Stylists are amazing. They have the unique task of getting into their clients’ psyches and using their history and current happenings to influence what clothes they will wear. A stylist’s decisions can influence the success of an album release or result in the success of a movie. Take Halle Bailey for The Little Mermaid. Throughout the movie’s press tour, Bailey's stylist Nichole Goodman dressed her in whimsical aquatic-themed ensembles. She was styled by various designers including custom Miss Sohee by Sohee Park. She wore a white dress embellished with crystals, and the whole look resembled an underwater fairytale.


Since Bailey’s premiere looks were so on theme, viewers got even more excited about the movie adaptation. Additionally, sourcing the clothes to bring the vision to reality requires impeccable attention to detail and vast knowledge. From archival pulls to small designers, the clothes someone wears matter, and the person who dressed them matters.

Dressing someone for an event is more than picking out a pretty dress or a nice suit. In the example of Halley Bailey and Nichole Goodman, it really did effect the success of the movie. Because of the thematic looks, the audience felt even more immersed in the world and lore of The Little Mermaid.
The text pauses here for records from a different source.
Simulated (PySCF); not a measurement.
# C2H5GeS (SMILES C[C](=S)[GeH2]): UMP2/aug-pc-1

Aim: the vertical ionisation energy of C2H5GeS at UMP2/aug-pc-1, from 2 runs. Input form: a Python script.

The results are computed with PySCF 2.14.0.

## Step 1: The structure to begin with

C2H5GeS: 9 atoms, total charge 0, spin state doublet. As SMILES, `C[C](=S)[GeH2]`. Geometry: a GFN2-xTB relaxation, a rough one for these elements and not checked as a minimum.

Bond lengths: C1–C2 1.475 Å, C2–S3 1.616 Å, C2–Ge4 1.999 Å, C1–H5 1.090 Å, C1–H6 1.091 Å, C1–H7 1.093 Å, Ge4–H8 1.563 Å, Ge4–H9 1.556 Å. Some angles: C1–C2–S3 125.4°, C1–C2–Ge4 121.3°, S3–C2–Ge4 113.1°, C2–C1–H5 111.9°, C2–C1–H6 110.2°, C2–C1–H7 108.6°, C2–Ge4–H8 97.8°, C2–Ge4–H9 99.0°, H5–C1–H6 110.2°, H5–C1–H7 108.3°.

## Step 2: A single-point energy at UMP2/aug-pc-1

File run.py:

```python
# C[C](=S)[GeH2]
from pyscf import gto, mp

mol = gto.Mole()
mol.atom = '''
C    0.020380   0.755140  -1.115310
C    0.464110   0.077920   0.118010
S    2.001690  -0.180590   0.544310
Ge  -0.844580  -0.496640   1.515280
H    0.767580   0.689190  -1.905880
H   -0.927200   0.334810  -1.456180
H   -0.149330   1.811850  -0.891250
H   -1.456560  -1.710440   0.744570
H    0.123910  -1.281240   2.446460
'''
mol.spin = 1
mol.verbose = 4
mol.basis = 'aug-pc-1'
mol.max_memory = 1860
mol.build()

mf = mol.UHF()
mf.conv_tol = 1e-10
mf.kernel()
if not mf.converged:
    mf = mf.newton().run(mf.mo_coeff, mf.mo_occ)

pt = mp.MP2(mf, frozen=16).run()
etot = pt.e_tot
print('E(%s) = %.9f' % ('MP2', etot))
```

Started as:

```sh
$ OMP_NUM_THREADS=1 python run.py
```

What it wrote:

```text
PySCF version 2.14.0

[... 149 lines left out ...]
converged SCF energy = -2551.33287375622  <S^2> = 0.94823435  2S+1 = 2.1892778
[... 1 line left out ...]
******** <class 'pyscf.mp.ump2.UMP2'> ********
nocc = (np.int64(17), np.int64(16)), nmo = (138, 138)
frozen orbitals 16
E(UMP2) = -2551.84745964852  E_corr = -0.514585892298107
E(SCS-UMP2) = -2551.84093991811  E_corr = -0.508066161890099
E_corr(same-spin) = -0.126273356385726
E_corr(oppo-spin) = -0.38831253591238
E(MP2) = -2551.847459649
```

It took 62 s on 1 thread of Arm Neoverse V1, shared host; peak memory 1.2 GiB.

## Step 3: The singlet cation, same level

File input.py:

Laura Sophie Cox and Ayo Edebiri

Stylist Laura Sophie Cox has the ability to understand her client’s specific goals and elevate those through clothing. Most notably, she styles Ayo Edebiri. And Edebiri always credits her stylist. Recently she has been seen in Loewe and Thom Browne. These designers not only look good on Edebiri aesthetically, but they also complement her age, career, and personality. It’s clear Cox understands Edebiri’s past, present, and future, and she is able to translate those abstract concepts through clothing. Edebiri’s career has been accelerating fast, so the styling of her is vitally important. Cox styles Edebiri in both playful and serious looks, sometimes combining the two themes, to translate her career experiences into clothing.

Read here to learn more about Laura Sophie Cox.



Loewe: This Loewe by John Anderson look, which Edebiri wore for the Time 100 red carpet, perfectly captures her playfulness through the balloons, which speaks to her roots and skills as a comedian, as well as her sophistication and maturity through the stark white color and masterful draping. Loewe’s philosophies from this show were all about exploring surrealness and escapism, especially needed at the current time. This show was subdued while being avant-garde, two opposing forces that came together to create this highly memorable collection. What stylists do is purposeful and has a deeper meaning. By wearing this dress to the Time event, a dress which comes from a collection that invites us to rethink the normalities of everyday life, Edebiri and Cox are doing the same thing the Loewe was doing. They invited us to investigate the fantastical elements in daily life in a professional sphere.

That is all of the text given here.